Monday, February 23, 2015

On the Ripple Desk - featuring, Hidden Cabins & Eyeswan split 10", and 5 AM

It's been such a long time since I sat down to write some reviews.  Just got way caught up with running the Ripple Music record label.  Public acknowledgement to my brother, Penfold, who's taken it upon himself to help keep Ripple Effect rolling seamlessly while my energies were diverted elsewhere.

But I'm back (whether you wanted me back or not).  And to start with I'm going to catch up with the mountains and summits of submissions on my desk to shed some light on some killer releases, new or . . . not quite so recent.

Hidden Cabins/Eyeswan - Weathered 10" split.

Forget the gorgeous marbled vinyl, and forget the fact that I dig the 10" vinyl format, what we got here are just some killer cuts of post-indy rock.  While Hidden Cabins are new to me, the vinyl came to me via Craig Cirinelli [also of (Damn) This Desert Air & The World Concave] who's here on vocals/percussion.  I've been a big fan of both of the aforementioned projects, so had no hesitation jumping in and giving this vinyl a spin.  For Hidden Cabins, Craig is joined by  Brian Hofgesang [also of Books…] on guitars/effects/vocals.

This is damn fine, moody, evocative post-punk, post-indy, post-whatever rock, with two cuts that only leave me wanting more.  Powerful and emotional is the name of the game here.  Even though they dig the acoustic guitar, don't call them a folk act as they know how to turn up the volume, injecting a healthy dose of gut and grit into their melodic, expandable songs.  Definitely worth checking out.

Flipside, Eyeswan also hail from New Jersey, and teamed up with Hidden Cabins to unleash this 10" on UK's Engineer records.  Eyeswan plow a similar road of post-emo-ish punk with chiming guitars and catchy melodies.  The vocals here are a bit higher pitched and more in line with what I usually think of as emo, but not whiny or annoying.  Both bands are masters at bringing a somber ambiance to their post-emo pop, with Hidden Cabins specializing a bit more in the mood and Eyeswan a bit more on the energy.

It's no wonder these bands are good friends.  Their sound is similar enough that the split flows flawlessly from song to song (and the bands alternate songs on each side, rather than split sides).  Engineer Records did well to pick this up, and I believe copies are still available. So, if post emo-punk is your flavor, you gotta check this split out.  I'm digging it.

5 AM - Broken///Beautiful

It was quite a few years ago that I wrote about a moment of perfect serendipity, when I was driving up the 101 freeway early in the morning, with the sun rising, the pelicans soaring over the coastline, and Five AM blaring from my car stereo.  Since then, that album has always held a spot of pop perfection in my mind, filed next to such radio starts as Matchbox 20.  Since then, the band has been silent, but recently Five AM, traveled to LA to start on their new album with producer John Fields. The multi-platinum producer has worked with some of the biggest names in the music business from rock bands like Switchfoot, Jimmy Eat World, Lifehouse and Goo Goo Dolls, to chart-dominating pop acts like the Jonas Brothers, Pink and Miley Cyrus.

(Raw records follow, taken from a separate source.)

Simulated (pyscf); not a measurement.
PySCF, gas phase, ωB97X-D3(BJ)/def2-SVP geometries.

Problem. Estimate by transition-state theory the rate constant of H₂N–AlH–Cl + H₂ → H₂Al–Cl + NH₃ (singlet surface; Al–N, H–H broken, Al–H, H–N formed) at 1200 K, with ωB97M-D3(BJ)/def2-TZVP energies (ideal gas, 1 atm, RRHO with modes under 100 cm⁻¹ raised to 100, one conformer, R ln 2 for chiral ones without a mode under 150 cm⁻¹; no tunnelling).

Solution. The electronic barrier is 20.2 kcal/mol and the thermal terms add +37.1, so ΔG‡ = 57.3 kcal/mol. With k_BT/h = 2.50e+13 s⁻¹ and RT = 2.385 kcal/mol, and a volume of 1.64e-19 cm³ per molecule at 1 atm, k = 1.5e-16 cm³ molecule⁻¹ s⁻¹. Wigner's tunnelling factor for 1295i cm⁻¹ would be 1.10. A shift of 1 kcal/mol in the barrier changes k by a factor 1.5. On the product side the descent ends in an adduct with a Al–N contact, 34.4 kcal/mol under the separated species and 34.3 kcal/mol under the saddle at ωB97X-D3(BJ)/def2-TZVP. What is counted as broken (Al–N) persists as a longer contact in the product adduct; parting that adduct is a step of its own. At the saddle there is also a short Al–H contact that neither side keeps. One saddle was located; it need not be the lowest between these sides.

And the long wait was well worth it.  Musically, 5 AM pull from such influences as U2, Matchbox 20, Snow Patrol, and Foo Fighters to craft what is simply some of the most exquisite, radio-friendly pop-rock out there.  Toss in some 80's keyboards and angular structures reminiscent of the Cars on "Let's Go" and we got about as satisfying a listen of radio pop as I've heard in ages.  Most importantly, besides the solid hooks, sweet melodies, soaring choruses, and dynamic playing, 5 AM have a real singer who's voice, while smooth, isn't afraid to dig deep to find a little soul.  I'm so tired of pop music men singing all whiny and wimply a la One Republic.  Pop music didn't used to be a fey venture, and with Five AM in the game I'm happy to say that a little muscle has returned.

Now, if there is any justice in this world, 5 AM will find their place on the airwaves, YouTube channels and streaming services taking the place of wimpier bands.  I can't think of any good reason this band isn't as huge as One Republic.  Each song is simply crafted and built for widespread radio play.   But don't take my word for it, jump on in and give it a listen for yourself.